I finished reading Here’s the Story: Surviving Marcia Brady and Finding My True Voice by Maureen McCormick (Amazon has the hardcover marked down to a “bargain-priced” $8-something from $25-something, and doesn’t that seem like that would be the kind of thing you wouldn’t want to know if you were the author, even if you knew it happened to ALL hardcovers?), and I liked it.
Celebrity autobiographies must be very, very difficult to write, because of reader expectations. When I’m reading one, I want to be DISHED some DIRT. I want to hear about other celebrities. I want some behind-the-scenes stuff, and I want to hear some of the personal-life stuff the celebrity didn’t talk about at the time it was happening. I want photos I haven’t already seen in a magazine.
But! Too much dirt and I start feeling uncomfortable, or like the celebrity is so attention-hungry they’ll say anything. Or I start thinking the other celebrities should have had an opportunity to respond to the startling accusations, and that no one should be revealing SOMEONE ELSE’S drug use, affairs, spending habits, etc., especially to enhance their OWN life story. And if I hear too much personal-life stuff, I start rolling my eyes and thinking, “Do you really think we CARE about that, just because we like your acting work?” And sometimes I come away from the whole thing feeling like I’ve gotten to know the celebrity better but wishing I hadn’t.
I don’t think I’d risk that impossible tightrope if I were them, and so I try to be merciful when reading. I think, “Remember, I ASKED for this” and “Well, at least there are TWO photo sections!” (There MUST be at least one photo section. If there are no photos, the book is crap. The end.) and “This is a CELEBRITY AUTOBIOGRAPHY.”
There is a part about halfway through the book where she Finds God (it’s right around the time she gets interested in a Hot Religious Guy), and at first it seems as if the rest of the book will be like that. But it fizzles out, except for the occasional “blessed” or “humbled” or reference to how God gets the credit for keeping her slap-face marriage to Hot Religious Guy from falling apart (he felt he couldn’t divorce her, seems to be the gist of it).

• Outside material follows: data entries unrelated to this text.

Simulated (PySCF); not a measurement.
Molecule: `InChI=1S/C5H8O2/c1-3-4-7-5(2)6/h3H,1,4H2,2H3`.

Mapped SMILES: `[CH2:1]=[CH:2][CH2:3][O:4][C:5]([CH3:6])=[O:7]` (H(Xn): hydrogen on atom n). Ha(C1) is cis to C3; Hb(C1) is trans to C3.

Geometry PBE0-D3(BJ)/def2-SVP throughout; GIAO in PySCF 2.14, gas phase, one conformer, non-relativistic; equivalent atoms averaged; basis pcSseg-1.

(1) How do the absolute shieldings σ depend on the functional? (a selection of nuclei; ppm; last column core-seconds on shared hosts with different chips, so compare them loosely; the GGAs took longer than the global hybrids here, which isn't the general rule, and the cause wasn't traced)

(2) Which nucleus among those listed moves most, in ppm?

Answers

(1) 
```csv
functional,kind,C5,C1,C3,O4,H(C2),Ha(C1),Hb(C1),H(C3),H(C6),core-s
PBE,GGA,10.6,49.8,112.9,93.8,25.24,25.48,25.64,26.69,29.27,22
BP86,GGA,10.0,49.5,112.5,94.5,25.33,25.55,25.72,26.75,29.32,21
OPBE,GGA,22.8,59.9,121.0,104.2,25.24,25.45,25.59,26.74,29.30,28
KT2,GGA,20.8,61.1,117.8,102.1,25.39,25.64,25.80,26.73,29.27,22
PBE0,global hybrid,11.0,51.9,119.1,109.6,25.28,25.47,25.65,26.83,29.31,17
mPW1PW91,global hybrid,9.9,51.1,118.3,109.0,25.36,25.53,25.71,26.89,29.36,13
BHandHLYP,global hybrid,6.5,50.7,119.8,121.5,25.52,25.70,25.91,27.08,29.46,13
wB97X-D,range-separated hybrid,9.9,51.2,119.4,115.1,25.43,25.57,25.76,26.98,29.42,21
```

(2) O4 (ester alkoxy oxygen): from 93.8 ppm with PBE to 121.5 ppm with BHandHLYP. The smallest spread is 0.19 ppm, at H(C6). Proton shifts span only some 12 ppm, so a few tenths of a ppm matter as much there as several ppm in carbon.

There are many long sections about the crazy feud she’s having with her brother and father, and it made me feel a little uncomfortable because it seems kind of unfair that she gets to publish her side in a book. Not that I’d be all eager to give them their own chapter for rebuttal, if I were her, and it’s hard to imagine a “their side” that would change anyone’s sympathies.
Keeping all those things in mind, the Maureen McCormick autobiography falls into the Meets or Exceeds Expectations category. There were times when I thought, “I DID want to hear about this, but…perhaps not so many times?” (example: how hot she was for almost every guy she worked with, including the ones much older than her), or when I thought, “Being temporarily famous really does a number on people,” or “Listen, I’m not sure that other celebrity’s highly complimentary quote about you was, um, sincere“—but overall, I was pleased with the dirt/personal level, and I finished the book feeling more fond of Maureen McCormick than when I started reading.
Also, if I ever meet her, I will NOT say “Marcia Marcia Marcia!” to her. Not that I would have anyway. I would have been the sort who would have accidentally drawn embarrassing attention to our age difference by talking about how much I loved her when I was a little, little girl, and then would have made things worse by blurting how sad it was that I hadn’t seen her in anything SINCE then, and then would have completed the triptych by saying sympathetically, “That show must be really embarrassing NOW, right? I mean, the plots! the acting! the singing! the hair-brushing! your PANTS! …But it was the ’70s, I guess. I was really too young to remember it.”